Many of the Senate bill’s sponsors are from states where farming and forestry are important components of their economies.

Alabama Power company, one of the Department of Energy’s "Green Power Partners," offers a Renewable Energy Rate that gives residential customers the option of purchasing blocks of renewable energy. According to DoE, "the initial source of the green power will be Alabama-grown switchgrass co-fired in a utility-owned coal-fired power plant."

It looks like the Senator from Alabama may be responsible for one of the most left-field phrases in recent SOTU memory — a real teleprompter-squinter for Bush.

(Incidentally, is it me, or is Bush’s energy policy nothing but spastic flailing toward this well-connected special interest and that? There’s no other discernable pattern.)

One last thing Kevin says I would take some issue with:

If the left loves ethanol for environmental reasons and the right loves it so we don’t have to buy so much oil from Saudi Arabia, maybe there’s a deal to be made.
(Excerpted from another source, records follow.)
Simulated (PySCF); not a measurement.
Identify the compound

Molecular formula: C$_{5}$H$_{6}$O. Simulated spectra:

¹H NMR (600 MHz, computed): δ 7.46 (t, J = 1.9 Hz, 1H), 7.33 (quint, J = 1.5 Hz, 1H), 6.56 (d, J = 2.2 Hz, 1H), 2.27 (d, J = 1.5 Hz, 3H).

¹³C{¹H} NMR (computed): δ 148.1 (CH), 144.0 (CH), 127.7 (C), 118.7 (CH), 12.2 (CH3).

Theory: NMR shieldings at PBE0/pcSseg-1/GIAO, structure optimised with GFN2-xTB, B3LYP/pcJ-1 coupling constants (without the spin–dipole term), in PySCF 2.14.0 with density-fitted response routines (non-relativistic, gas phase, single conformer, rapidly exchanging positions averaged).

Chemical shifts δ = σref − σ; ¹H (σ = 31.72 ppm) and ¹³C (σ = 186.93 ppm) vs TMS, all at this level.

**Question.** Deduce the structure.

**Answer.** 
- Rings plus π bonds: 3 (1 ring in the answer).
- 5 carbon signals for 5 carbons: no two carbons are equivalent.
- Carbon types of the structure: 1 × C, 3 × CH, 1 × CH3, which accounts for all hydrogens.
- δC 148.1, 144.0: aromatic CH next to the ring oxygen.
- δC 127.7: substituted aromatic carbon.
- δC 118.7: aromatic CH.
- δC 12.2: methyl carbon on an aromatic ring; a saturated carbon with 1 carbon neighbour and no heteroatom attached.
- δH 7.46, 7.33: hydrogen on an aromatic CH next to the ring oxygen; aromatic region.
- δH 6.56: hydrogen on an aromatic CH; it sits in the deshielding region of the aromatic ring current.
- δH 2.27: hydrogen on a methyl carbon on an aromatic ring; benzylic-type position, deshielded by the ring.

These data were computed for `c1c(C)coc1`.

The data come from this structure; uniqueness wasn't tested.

I don’t know about "the left," but I don’t think smart environmentalists "love ethanol" — not without qualification. In reality, "ethanol" in the context of American politics means domestic ethanol, and that means corn-based ethanol. Corn is already heavily subsidized and grown by some of the worst actors in the corporate world, and as a chemical-heavy, soil-depleting monoculture, it’s not exactly an unmixed environmental blessing.

I would love ethanol if it were cellulosic, but right now it’s not, and I’ve yet to hear anything more than techno-optimism about how “wood chips, stalks, and switch grass” are going to get more voluminous and cheap than corn any time soon.